Cat Sanctuary


Alexandria – KN

One of the big Sanctuary Events of last summer was the arrival of more than 40 cats and kittens into our care, mainly thanks to the efforts of Leslie and the med staff.  The initial story was told in the blog entry Can there be such a thing as Too Many Kittens?

Kitten pile – LL

As we move into 2020, things are settling down. Most of the youngest kittens have been socialized and adopted out; some of the older ones – likely unneutered strays rather than ferals – are making themselves comfortable in the Val Jones pen with the friendlier FIV+ cats.  Pen 6 is still the home of a group of charming but very wary teens;  their progress will be encouraged by our cat whisperers, but at the moment it’s arms-length contact only – though they’re certainly displaying curiosity.

Aphrodite – KN


The young queen Juno – LBF

One of the reasons the feral colony ballooned so quickly is that young females come into heat at as little as 4-6 months, and once kittens start producing kittens the only way to curb it is to trap and neuter them all.  We have our share of small female cats in the Sanctuary who are often mistaken by visitors for kittens, and we have to explain that when a young malnourished female gives birth to a litter, she may never make her full adult size, because all her resources go to nurturing her offspring.

Little Simone and her big boy Bantam – MW

One of the trapped cats turned out to be a pregnant mama like this. Alexandria surprised everyone at the shelter when she suddenly gave birth to four or five kittens.  Probably because she was so young, some of the kittens didn’t survive, but she and the two living ones went into fosterage with one of our most experienced kitten nurturers. She proved to be a good mother – almost too good, because she was very protective of her babies, and very hard to handle.  Once they were independent, she was spayed and re-settled at the Sanctuary – as a feral, she was not a candidate for adoption, though both her kittens were adopted.

Alexandria – LBF

With no more kittens to protect, Alexandria was more amenable to advances from the Kitty Comforters. Once released from her cage, she was quick to explore and to socialize with other cats.

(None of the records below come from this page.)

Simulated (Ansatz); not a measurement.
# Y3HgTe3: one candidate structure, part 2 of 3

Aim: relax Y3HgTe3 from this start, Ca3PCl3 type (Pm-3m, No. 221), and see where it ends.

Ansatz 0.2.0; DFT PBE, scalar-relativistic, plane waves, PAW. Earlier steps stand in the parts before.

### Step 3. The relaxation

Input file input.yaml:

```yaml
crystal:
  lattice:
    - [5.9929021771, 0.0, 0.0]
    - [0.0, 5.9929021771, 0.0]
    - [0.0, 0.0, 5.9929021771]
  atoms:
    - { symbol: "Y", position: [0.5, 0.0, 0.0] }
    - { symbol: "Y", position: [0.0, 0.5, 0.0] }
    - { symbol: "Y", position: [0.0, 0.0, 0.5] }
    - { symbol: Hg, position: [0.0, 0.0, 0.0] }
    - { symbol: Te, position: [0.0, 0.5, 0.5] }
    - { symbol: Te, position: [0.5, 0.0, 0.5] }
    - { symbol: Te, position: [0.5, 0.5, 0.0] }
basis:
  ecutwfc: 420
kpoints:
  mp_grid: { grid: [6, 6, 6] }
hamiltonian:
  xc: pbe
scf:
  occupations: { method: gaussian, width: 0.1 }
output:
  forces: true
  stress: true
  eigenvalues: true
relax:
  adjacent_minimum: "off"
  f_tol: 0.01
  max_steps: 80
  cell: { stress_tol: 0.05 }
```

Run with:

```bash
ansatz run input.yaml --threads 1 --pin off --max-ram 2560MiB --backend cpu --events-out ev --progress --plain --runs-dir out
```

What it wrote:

Alexandria has no sense of personal space;
Moxie is tolerant – KN

Among other little black cats, it’s easy to distinguish her by her distinctive chest and toe marking – which proved useful, when her exploring took the form of tree-climbing!

Satisfaction, once she’s up! – KN

She’s pretty fearless, and a challenge to Gizmo, who’s the other serious tree-climber. Neither one will be particularly happy when the tree has to be felled – unfortunately, it’s not in healthy shape, and needs to be replaced.  We will need to bear in mind the need for some sort of climbing frame to replace it!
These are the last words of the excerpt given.